Our challenge is to change and introduce new product offerings in new formats and across different platforms to cater to this shift in behaviours and habits. For example, our app was introduced only late in 2019 but within just 5 years it has grown in a supercharged way from zero to representing almost half our total sales – driving this rapid ramp-up are the Gen Zs and Gen As. Similarly, we are looking at new ways to connect with the demographic through innovative new formats and offerings.

How are you balancing the increasing demands of legal risk management with the expectation to drive business value and strategic insight?

There’s a quote I like to highlight – “A ship in a harbour is safe but that is not what ships are built for”. I find most legal teams manage and guard against legal risk to the detriment of achieving the company and business aims. Many times, business units are reticent or even afraid to bring in the legal team till the last possible moment, if not leave them out in the dark, on deals and initiatives for fear of being shut down or called out of risk. This chilling effect does a disservice to both sides – the legal team isn’t privy to what is actually happening for the business and unable to structure the contract or initiative in a better way, and the business team isn’t able to go ahead to drive the numbers ahead with assurance of risk management sorted. While legal risk management is needed, there is need for legal teams to recognise they are part of the business team and everything being done by legal must add value to the business and ladder back to achieving the company’s aims.

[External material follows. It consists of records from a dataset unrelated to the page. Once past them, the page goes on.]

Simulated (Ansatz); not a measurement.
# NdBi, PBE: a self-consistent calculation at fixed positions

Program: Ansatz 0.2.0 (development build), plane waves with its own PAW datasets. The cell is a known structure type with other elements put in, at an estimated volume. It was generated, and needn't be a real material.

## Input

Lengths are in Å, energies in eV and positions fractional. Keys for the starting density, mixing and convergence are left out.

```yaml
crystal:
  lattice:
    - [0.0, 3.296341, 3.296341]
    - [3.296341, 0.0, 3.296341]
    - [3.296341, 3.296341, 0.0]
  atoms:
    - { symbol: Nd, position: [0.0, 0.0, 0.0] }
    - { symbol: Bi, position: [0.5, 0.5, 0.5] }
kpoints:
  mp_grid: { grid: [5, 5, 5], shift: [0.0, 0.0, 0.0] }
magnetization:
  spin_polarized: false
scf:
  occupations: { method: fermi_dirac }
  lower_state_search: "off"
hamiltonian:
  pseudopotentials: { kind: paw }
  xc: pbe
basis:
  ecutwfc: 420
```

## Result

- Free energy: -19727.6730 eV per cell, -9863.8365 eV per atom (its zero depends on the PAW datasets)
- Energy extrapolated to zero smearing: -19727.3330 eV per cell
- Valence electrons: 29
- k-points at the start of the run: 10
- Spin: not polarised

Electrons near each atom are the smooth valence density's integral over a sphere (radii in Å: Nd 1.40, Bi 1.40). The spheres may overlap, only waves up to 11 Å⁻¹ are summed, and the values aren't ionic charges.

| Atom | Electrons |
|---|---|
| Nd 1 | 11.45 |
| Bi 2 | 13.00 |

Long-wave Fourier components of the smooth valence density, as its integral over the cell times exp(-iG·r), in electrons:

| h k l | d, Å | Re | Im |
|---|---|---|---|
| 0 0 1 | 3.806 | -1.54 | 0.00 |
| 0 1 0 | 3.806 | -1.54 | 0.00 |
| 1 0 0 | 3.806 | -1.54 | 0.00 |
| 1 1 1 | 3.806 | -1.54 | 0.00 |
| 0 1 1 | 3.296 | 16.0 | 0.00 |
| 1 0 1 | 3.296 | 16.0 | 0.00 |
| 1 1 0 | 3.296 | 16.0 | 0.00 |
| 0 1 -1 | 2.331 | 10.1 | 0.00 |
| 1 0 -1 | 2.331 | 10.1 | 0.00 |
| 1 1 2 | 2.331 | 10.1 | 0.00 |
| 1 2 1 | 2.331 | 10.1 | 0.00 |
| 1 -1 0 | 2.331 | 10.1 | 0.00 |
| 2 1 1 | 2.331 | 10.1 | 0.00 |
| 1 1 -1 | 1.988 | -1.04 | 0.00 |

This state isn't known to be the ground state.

As General Counsel, my expectation is that each of my team members is a business stakeholder that helps structure deals and contracts to achieve the goals set out. This is opposed to a legal counsel with a mindset of just managing legal risk in support. This diametrically opposite mindset helps to set the cadence of actively thinking of how best to help the business drive value and growth while managing legal risk and so advise on strategy accordingly. This makes it much more natural to balance risk issues while driving business value and thinking out of the box given that the main intent and strategy is to drive the company plan in as manageable way as possible.

What’s one lesson or insight from your in-house journey that you wish you’d known earlier and would share with a fellow GC today?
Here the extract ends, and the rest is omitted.